We have a CEO
Maybe we have an excellent chief executive of fire and rescue services, but we have no prime minister.
The days of fire showed us the happy fact that an efficient CEO sits in the Prime Minister's Office. Sits? No way! Runs. He is an active man - he could be seen every day in the field giving out orders. He has connections - he enlisted the aid of the best planes from around the world to save us. And he is a man of marketing skills - he knew how to ensure good public relations for his activities.
There he was, wearing the right shirt. There he was in the correct pose for the photographers. There he stopped the armored car, where we could see him looking up at the skies, at the super wonder from America. There he was being photographed while talking with the captain in the cockpit of the jumbo plane that spits out the most water in the world. And there he was in a helicopter looking out over our country burning, as if to say: You have someone in the skies you can rely on. A veteran broadcaster even asked on state radio (in wonder peppered with admiration ): "He has already been in the field three times; will there perhaps be a fourth time?"
What can you say? An efficient CEO and an excellent PR man. After all, the surveys do not lie. Sixty-eight percent of the public thought he had acted well. His wife, too, talked to the media about him in wonderment.
This CEO is called Benjamin Netanyahu. Just give him a worthwhile fire and he will be ready to prove himself. True, all of this was accompanied by overwhelming public relations - the camera is the message - but the fact is, the planes took off and the fire was extinguished. There was an unexpected problem. Just as the salvation army went back to base in Azerbaijan and Cyprus, we once again had to land on the hard surface of reality. Maybe we have an excellent CEO of fire services, but we have no prime minister. The peace process, that marginal and annoying matter, is completely stuck once again. Two years of blabbering, of lofty promises and flowery speeches, have gone by but there is nothing, nothing, nothing.
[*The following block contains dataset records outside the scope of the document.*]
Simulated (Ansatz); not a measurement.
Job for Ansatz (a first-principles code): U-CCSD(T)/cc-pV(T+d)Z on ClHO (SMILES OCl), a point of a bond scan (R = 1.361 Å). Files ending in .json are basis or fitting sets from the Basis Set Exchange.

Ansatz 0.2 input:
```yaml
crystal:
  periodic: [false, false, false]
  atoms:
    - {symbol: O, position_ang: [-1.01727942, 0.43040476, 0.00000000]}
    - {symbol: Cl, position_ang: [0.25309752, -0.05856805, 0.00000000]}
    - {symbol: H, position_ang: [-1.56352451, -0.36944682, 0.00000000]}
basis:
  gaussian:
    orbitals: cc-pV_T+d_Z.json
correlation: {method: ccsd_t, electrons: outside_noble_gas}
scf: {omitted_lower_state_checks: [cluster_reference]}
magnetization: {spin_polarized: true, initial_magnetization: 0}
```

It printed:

What is the army of propagandists going to say now? What are the court commentators going to write? That Netanyahu put out the fire? That Netanyahu is in favor of two states? That it's all Iran's fault? The Americans did not even give him a few days of grace to enjoy the glory of the extinguished fire - another huge blaze that no jet of water can put out had already ignited: the decisive announcement about the failure of the talks.
This is the time for Netanyahu to reach the only correct personal conclusion: His future is in administration. He is still not too old, he is still energetic enough, he can run a big company and even an international one, perhaps that of the Evergreen Supertanker.
The premiership? Courageous leadership? Not that. This is also the time when we have to wake from the illusions that have been spread around us. Nothing has changed. The "old" and "new" Netanyahus are one and the same.
His admirers will now brag that he has succeeded in bending U.S. President Barack Obama's arm. That's true. But what good will come to Israel from a weak America? Whom do we have in this world other than the United States? Half of his term has gone by and what have we seen? Not one achievement.
Netanyahu, too, must answer this honestly: You have been prime minister for two years and what have you changed? Iran is sticking to its guns, Gilad Shalit is still in captivity, you have continued rudely to ignore the Arab peace initiative, you have continued to reject Syria with imperviousness, and you promised the sky to the Palestinians but without freezing construction. Democracy has been cracked, racism is rampant, fascism is at the gate - but all you managed to do was put out the fire on the Carmel. For that we could make do with a CEO.
Netanyahu may have seen the charred trees but he is incapable of seeing the forest. It's no surprise he appeared during the days of the fire in front of every possible microphone, with Netanya Mayor Miriam Feirberg at his side or without her. He had something to say. In normal times, he avoids the microphones. He has nothing to say. Without an agenda, without a vision, without a clear and decisive weltanschauung, he avoids the media. He knows why. Operations manager - yes; leader - no.
Therefore, the recommendation of the house is that you should go back to management and marketing. That's your place. Travel the world. In the dazzling business world, there is no need to hide a lit cigar in your jacket pocket, and you do not need a worldview or the ability to identify historical processes. There is no newspaper that will blacken your name and you will not even have Tzipi Hotevely or Eli Yishai on your head. After all, you have so many friends in that wide world, you fit it like a glove fits a hand, and you will enjoy every minute. Who knows? Maybe at a VIP room at an airport terminal you will meet your friend from the unit, Ehud Barak. Then you should recommend that he follow in your footsteps.